This Sunday, in this city, we finally get some clarity. If the Dolphins win, they advance to the final stretch run against the three AFC East teams with a legitimate chance for the playoffs.
If they lose, it suggests they're the same old re-run we've been watching for most of the past 15 years.
That simple, right?
You beat a mediocre Pittsburgh team on the road, maybe in the snow, and you will have done just enough in the last month to set up a run for the playoffs. And if it seems we've moved back and forth over this tired ground forever, there's a reason.
"Progress," is the word Dolphins owner Steve Ross stated as his goal in August.

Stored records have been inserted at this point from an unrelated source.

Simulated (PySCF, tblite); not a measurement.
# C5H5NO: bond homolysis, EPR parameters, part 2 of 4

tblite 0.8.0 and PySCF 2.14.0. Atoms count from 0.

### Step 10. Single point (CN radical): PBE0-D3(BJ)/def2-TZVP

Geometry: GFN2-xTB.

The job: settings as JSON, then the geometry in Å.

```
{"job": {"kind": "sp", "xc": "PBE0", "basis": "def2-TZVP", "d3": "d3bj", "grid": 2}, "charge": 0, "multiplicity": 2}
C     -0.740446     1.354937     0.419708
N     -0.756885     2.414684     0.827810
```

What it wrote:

After all they've been through — all they're still going through with the Jonathan Martin investigation — they deserve credit for keeping their season together. But credit is a Sunday-to-Sunday proposition at this point.
Progress would be making the playoffs even by a thread. Progress would be for coach Joe Philbin to take a team that has more talent than its record bears. Progress would be for this defense to Sunday against a one-dimensional Pittsburgh team do what it did to a no-dimensional Jets team last week.
Pittsburgh's one dimension is Ben Roethlisberger's arm. When the Steelers started 0-4, the question was if Roethlisberger was aging, at 31, before his time. He's thrown 13 touchdowns and three interceptions in the past five games and no one's saying that.
"We see what he's doing, we know how good their passing game is," Dolphins cornerback Brent Grimes said.
Roethlisberger has thrown 18 of his 21 touchdown passes this year to receivers. The Dolphins secondary has given up one touchdown to a receiver all year. Answer who wins that matchup and you'll decide what team advances in the knockout phase of December.
And answer this: Is Ryan Tannehill ready to be the tide that lifts this offense?
Before you answer that, consider this: A second-year quarterback lost a top receiver, a couple of offensive lineman, has a bad running game and in his past five games has thrown five touchdowns and five interceptions to help his team to a 3-2 record.
That's not Tannehill.
That's Indianapolis' Andrew Luck.
All the same facts fit for Tannehill except he's thrown six touchdowns and four interceptions in the past five games. Tannehill isn't Luck. He doesn't have his talent or portfolio. But the point here is developing quarterbacks develop more steadily when good pieces are around them.
Maybe Tannehill and offensive coordinator Mike Sherman have found something of late. Tannehill has completed at least 62 percent of his passes in the past five games and his rating in each game has been above his 83.2 for the season (Luck's rating: 82.4).
Some of that is the offensive line has settled down. "I don't know how many times I hit the ground — maybe two or three tops," Tannehill said of last week's Jets win.
Pittsburgh presents an inviting target, too. Two years ago, it had the top-rated defense in the league. But it got old quickly and ranks 13th now (the Dolphins are 14th). In the pesky sack statistics that has troubled the Dolphins, the Steelers rank an unthreatening 27th.
Last year, the Dolphins had a 5-7 record at this point and talked of running the table. That didn't come. In 2009 and 2010, they were this same 6-6 and talked of making a run that also never happened.
We could turn the pages through the years. And turn them. But what's the point? Everyone's weary of the Dolphins of the past decade.
"We're in a win-or-be-home-in-January [mode] and we want to keep playing," Tannehill said.
Pittsburgh has the same idea. A week ago, the Dolphins knocked out a bad Jets team. Now they try to do the same to a better Steelers team. Progress? This is a Sunday to show some.